Visuals. Eye-catching effects are both a great distraction and a great attention-getter. Prefer your powers or control of the local environment over something gimmicky. Only go with the really corny stuff if it's big - quantity has a quality all its own.

Delivery. Patter is vital. Vocabulary is crucial. Seriously, defraud someone of a dictionary. Thieve a thesaurus. Check YouTube for videos of Singularity in action. She was amazing, simply unparalleled in her ability to monologue. Practice some speeches in front of a mirror if you have to. Join Toastmasters.

Surprise. You can build up a lot of social momentum by opening with a surprising move. You don't want explosions or anything immediately dangerous, just something that holds the attention. Peoples' attention flows like a river, and you want to bust the dam and get the current flowing.

Passion. You have to care about what you're doing, and it needs to show. If your heart isn't in it, people won't care. Before you can convince anyone else you're serious, you have to convince yourself.

Competition. For you to hold the attention of the crowd, you need to eliminate competing influences. The tall blade of grass gets cut, and you need to be ruthless in applying your lawnmower. If someone decides to make a stand against you, you need to restrain them in the fairest way possible. The idea of fairness is really critical here. Don't "make an example" of people. Just make it clear that anyone who gives you trouble will be dealt with, and deal with everyone the same way.

If you can master these elements, your audience will be receptive to your program, and may even appreciate the spectacle. Everybody likes to be part of something larger, and you're giving them the opportunity to do so.

Stress management is related to pathos in some ways, but it's different enough to warrant its own discussion. Basically, any overt act of villainy will cause stress in observers. Your job is to channel this stress into productive channels - things that help you.

Members of the crowd will respond in one or more of these ways:

Fight. The civilian will be argumentative, assertive, and possibly difficult to deal with. A skilled villain can sometimes get these people to direct their aggression against each other, or some other threat, rather than you. Like water, anger flows along the channels of least resistance. If you don't feel confident of your ability to manage such feelings, though, ignore these people unless they directly get in your way. If a hero is on the scene, they become his problem, not yours.

Flight. The civilian will try to get away from you. Good - unless your plan requires the cooperation of a crowd (and why would you make such a plan without guaranteeing the crowd's reactions?), this is perfectly fine. The civilian stays safe, you have one less variable to worry about, and you can go about your business.

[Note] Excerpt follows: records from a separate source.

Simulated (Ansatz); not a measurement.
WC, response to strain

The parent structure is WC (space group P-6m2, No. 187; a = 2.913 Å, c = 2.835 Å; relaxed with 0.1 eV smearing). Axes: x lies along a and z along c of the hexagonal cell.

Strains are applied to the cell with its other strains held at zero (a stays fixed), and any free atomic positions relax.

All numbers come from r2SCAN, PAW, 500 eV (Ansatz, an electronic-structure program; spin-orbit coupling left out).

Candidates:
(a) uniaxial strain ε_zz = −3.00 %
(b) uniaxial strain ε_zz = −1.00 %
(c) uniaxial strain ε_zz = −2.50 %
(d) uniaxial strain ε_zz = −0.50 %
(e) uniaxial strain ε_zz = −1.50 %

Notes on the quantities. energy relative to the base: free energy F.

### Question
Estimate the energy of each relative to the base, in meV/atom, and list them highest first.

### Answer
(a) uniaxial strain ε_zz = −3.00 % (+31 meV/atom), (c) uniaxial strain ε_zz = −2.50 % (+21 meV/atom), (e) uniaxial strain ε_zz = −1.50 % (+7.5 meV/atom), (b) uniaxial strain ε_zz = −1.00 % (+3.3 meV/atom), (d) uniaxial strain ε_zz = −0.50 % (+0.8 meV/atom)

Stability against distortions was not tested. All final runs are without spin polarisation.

Freeze. The civilian will freeze up - become unresponsive, stop moving, curl up into a ball, whatever. This is probably okay, but between this and flight you'd prefer flight. Point such people out to any heroes on the scene when you need a distraction.

Fawn. The civilian exhibits friendly behavior toward you. Their reaction to stress is to ingratiate themselves with you. This is what a lot of people think of when they hear "Stockholm Syndrome". This reaction is the most annoying of the four to deal with, and hopefully you won't have to.

Some studies say that males and females differ in their reactions - that males tend toward "fight or flight", while females tend toward "tend and befriend". My experience is that in a given crowd, the individual reactions are far more important than their genders. Mostly your goal is for nobody to move, for nobody to get hurt, and for nobody to get in your way.

Stress management, as a skill, involves doing the things that will provoke the most favorable reaction. Visualize stress flowing like water, with you directing the flow of it through your actions. Too little stress, and the crowd won't respect you - and then you'll waste time dealing with them. Too much stress, and peoples' panicky reactions dominate the scene, again forcing you to deal with it.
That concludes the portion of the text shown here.